David, in the comments of a previous post, asks if "300" really was a good movie.
But the acting wasn't actually good, the script was melodramatic, and the most emotional moments were kind of awkward (kind of like a typical teenage boy--lots of energy, but not quite so good at the more earnest bits).For me, it was a good movie in that it delivered what was expected in the way of the genre. It is an abiding story of epic stature and so was treated in the traditional and broadly heroic storytelling style. (And to one who tells stories for a living, that is pure joy!) That possibly makes it seem a bit anachronistic to modern ears and movie expectations, but we could corellate it with the old Western cowboy movie... without shirts!

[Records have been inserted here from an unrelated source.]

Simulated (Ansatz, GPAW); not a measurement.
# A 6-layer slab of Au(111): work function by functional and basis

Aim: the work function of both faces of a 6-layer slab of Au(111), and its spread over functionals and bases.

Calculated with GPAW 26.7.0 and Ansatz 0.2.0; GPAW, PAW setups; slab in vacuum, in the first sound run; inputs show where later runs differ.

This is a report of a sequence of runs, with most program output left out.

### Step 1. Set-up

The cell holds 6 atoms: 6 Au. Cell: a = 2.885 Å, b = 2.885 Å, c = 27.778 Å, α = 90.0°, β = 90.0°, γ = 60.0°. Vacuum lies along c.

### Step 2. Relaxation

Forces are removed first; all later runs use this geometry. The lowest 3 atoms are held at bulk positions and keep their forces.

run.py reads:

I accepted it as would some Greek citizen attending a play in his day. I would have no expectation of "reality" styling or emotional nuance. (You want awkward? The men played the female roles.) I would want the broad strokes; with wide margins between the dark and the light, good and evil, super-ego and sub-human. Frank Miller's visual styling meshed perfectly with the ancient retelling in that regard; a perfect complement of "voice" and visual. Plus, seeing it on the big screen just added to the effect. It loses quite a bit on the smaller venue of DVD.
The appeal of comic books to the primarily visually-oriented male has endured for the same reasons the very story of Thermopylae captures the imagination: Simple plot, over-the-top characters, stark contrasts, and the surprisingly sophisticated element of an overlooked flaw in all of the perfection of the Spartans. That can't be portrayed with fine engravings, but both have their place.
And besides, it was just freakin' awesome, okay?
No one should expect Frank Miller's styling to deliver on the level of a Shakespearean play, *ahem*.
Do I hafta explain why Samurai Jack kicks ass?